I went from Linux to a Mac for work years ago. Install home brew on day one and the experience overall will be much better.

The terminal on the Mac is surprisingly good. I felt right at home with it very quickly. Xcode comes with cli tooling to build software without a lot of messing with it and finding library dlls (looking at you, windows)

The window placement philosophy takes some getting used to (see yabai for a viable tiling window solution though) and the key modifiers will frustrate you (though I eventually ended up liking cmd a lot).

Overall though I feel like Mac gets a lot of hate where it’s not deserved. I still hate their business model, and my personal laptop is Linux for that reason, but the product itself is fine.

[-] dinckelman@lemmy.world 5 points 4 weeks ago

I use Nix on my M1 Pro machine, and it’s by far my favorite laptop yet. The company and their business practices absolutely do suck though.

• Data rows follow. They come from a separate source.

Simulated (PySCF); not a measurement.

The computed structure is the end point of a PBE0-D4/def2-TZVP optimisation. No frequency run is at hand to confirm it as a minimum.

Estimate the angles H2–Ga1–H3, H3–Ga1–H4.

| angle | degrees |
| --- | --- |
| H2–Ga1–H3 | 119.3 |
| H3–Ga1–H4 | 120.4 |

That said, there is certainly a middle ground for software there. I hate windows as much as the next guy, but macOS is at least Unix-adjacent, so it’s not a complete pain

[-] datavoid@lemmy.ml 2 points 4 weeks ago

If you have a MacBook, Swish is by far my most recommended application. Makes window management actually enjoyable. Also I think I used Better Touch Tool to set up custom 3 and 4 finger swipe actions / clicks.

[-] DJDarren@sopuli.xyz 1 points 3 weeks ago

BTT is a must-have, particularly if you use a non-Apple mouse. I have ctrl + l/r click to switch left and right between spaces. Also, click the scroll wheel for expose. Those couple of adjustments alone are worth its asking price.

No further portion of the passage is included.